Chapter 10 - Clustering Flashcards
Clustering - overviewa and types we discussed in class
unsupervised learning, used to help understand latent trends in data. we assign a class to each sample in the data matrix, however this class is not an output variable. Should we scale before clustering? Does Euclidean distance capture dissimilarity? type - K-means, Hierarchical
K-means
different from classification because there is no output variable (e.g., knowing height and weight but not gender)/ K is the number of clusters and must be fixed in advance. The goal of K-means is to {minimize the dissimilarity,maximize the similarity} within each cluster. min sum W(C_L) . Follow the process: 1) assign each sample to a K 2a) compute the centroid for each group 2b) reassign groups to nearest centroid [iterate until centroids don’t move].
Properties of K-means algorithm (4)
1) will always converge to a local minimum of W(C_L), not necessarily a global minimum
2) each step minimizes the distance to the centroid
3) each initialization will yield a different local min
4) in practice, we choose the k-means algorithm run which minimizes the objective function (you can run k-means several times)
Hierachical clustering
agglomerative. we do not have to commit to a choice of K clusters. bottom up clustering. the output of hierarchical clustering is a dendogram. y axis tells you distance between clustered groups. Hierarchical clustering is not always appropriate (gender and nationality are not nested or hierarchical).
4 types of linkage used in hierarchical clustering (and any potential downfalls of each type)
1) complete linkage - maximal intercluster dissimilarity
2) single linkage - minimal intercluster dissimilarity (suffers from chaining phenomenon)
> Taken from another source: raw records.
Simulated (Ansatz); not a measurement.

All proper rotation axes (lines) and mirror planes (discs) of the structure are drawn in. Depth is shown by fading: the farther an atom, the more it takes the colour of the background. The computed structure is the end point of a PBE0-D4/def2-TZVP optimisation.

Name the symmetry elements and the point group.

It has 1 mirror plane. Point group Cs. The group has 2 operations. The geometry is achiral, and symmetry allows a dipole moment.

3) average linkage - mean intercluster dissimilarity
4) centroid linkage - dissimilarity between centroid for cluster A and cluster B (can lead to inversions)
Choice of dissimilarity measure
the default is euclidean distance. correlation distance would group customers that purchase similar things, not just magnitude. mahalanobis distance: removes the effect of two different perturbations in the data that are correlated between many and only a few factors (weights both perturbations the same).